Each year at this time, RSA Security Executive Chairman and longtime industry expert Art Coviello comes out with a "state of the union"-type overview and performance summary. It's always a cogent, thoughtful and realistic inside look at what's going on in the business from the vendor community point of view.
Because vendors rely directly on what customers want, it's also a good—albeit indirect—look at customer perspectives.
In his media advisory sent to eWEEK Dec. 2, Coviello compared the current security landscape to terms made famous by Charles Dickens: "As I reflect on the year that has passed and think forward to the year that is to come, Dickens' timeless words come to mind, 'It was the best of times, it was the worst of times, it was the age of wisdom, it was the age of foolishness, it was the epoch of belief, it was the epoch of incredulity, it was the season of Light, it was the season of Darkness ... ' "
"Can you imagine a more apt description of the times in which we are living and the dichotomy between all of the technology innovation we enjoy and the oppressive cyber-threat under which we live?" Coviello asked.
The Best of Times: Benefits of IT Are Wondrous
There's no question that mobile and cloud technologies continue to make our lives more efficient, more productive and generally better. "Mobile is rapidly catching up to PCs as the preferred means of interacting with the digital world—mobile Internet traffic is predicted to account for more than 30 percent of total Internet traffic by the end of the year, which represents a doubling of mobile traffic over the past 18 months. If you eliminate passive Internet traffic like streaming, mobile's rising dominance is hard to dispute," he said.
But as pervasive as mobile computing has become, "it is nothing in comparison to the cloud," he said. "Upwards of 90 percent of organizations and 90 percent of Internet users are now relying on the cloud for easy, inexpensive, and ubiquitous access to storage and services. The Internet has evolved from being the connection to storage and services to being the location of storage and services."

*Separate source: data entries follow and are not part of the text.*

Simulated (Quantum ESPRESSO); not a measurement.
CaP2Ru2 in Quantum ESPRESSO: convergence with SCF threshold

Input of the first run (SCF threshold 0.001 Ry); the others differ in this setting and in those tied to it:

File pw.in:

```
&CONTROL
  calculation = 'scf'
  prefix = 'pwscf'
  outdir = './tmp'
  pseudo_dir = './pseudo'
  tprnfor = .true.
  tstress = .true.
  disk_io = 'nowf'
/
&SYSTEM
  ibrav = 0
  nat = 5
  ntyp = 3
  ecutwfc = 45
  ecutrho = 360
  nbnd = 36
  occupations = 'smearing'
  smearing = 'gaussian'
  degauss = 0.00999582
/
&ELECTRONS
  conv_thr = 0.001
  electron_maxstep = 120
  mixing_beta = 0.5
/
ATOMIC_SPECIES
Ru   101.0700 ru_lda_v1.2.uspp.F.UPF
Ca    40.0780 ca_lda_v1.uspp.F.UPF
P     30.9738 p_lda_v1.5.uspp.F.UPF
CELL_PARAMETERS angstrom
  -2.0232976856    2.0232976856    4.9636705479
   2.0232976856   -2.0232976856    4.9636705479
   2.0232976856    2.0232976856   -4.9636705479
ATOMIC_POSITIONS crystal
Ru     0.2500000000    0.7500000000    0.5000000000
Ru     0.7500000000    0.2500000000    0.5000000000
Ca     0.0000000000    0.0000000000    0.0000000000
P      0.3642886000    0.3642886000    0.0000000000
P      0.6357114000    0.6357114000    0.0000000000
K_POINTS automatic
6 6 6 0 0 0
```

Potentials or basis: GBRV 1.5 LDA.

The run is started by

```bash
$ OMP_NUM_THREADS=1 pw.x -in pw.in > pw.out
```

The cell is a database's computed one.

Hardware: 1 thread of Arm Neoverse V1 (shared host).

The Worst of Times: Intrusions Never Stop
Despite technology's advances, however, the risk of our increasingly digital existence was brutally apparent during yet another "Year of the Breach," Coviello said. Many retailers (such as Target, Home Depot, and Michael's), financial services and health care organizations experienced damaging breaches in 2014, despite having in place what were considered strong security programs, he said.
"The fact that our pool of adversaries extends beyond criminals and hacktivists was further driven home by the growing sophistication and sheer number of nation-state cyber-attacks," Coviello said. "For the first time, those dubious nation-state cyber activities began to create real-world diplomatic crises [such as the escalating tensions between the U.S. and China]."
In other public sector news in 2014, Coviello said, the U.S. National Institute of Standards and Technology's work with industry resulted in the launch of the Cybersecurity Framework, which was a positive step forward in providing a common foundation for intelligently approaching today's cyber-security challenges.
"But little other real progress was made by the world's governments. The [Edward] Snowden revelations of 2013 continued to polarize the privacy debate and stymie the critical information-sharing legislation we need to collectively secure our companies, industry and economy," Coviello said.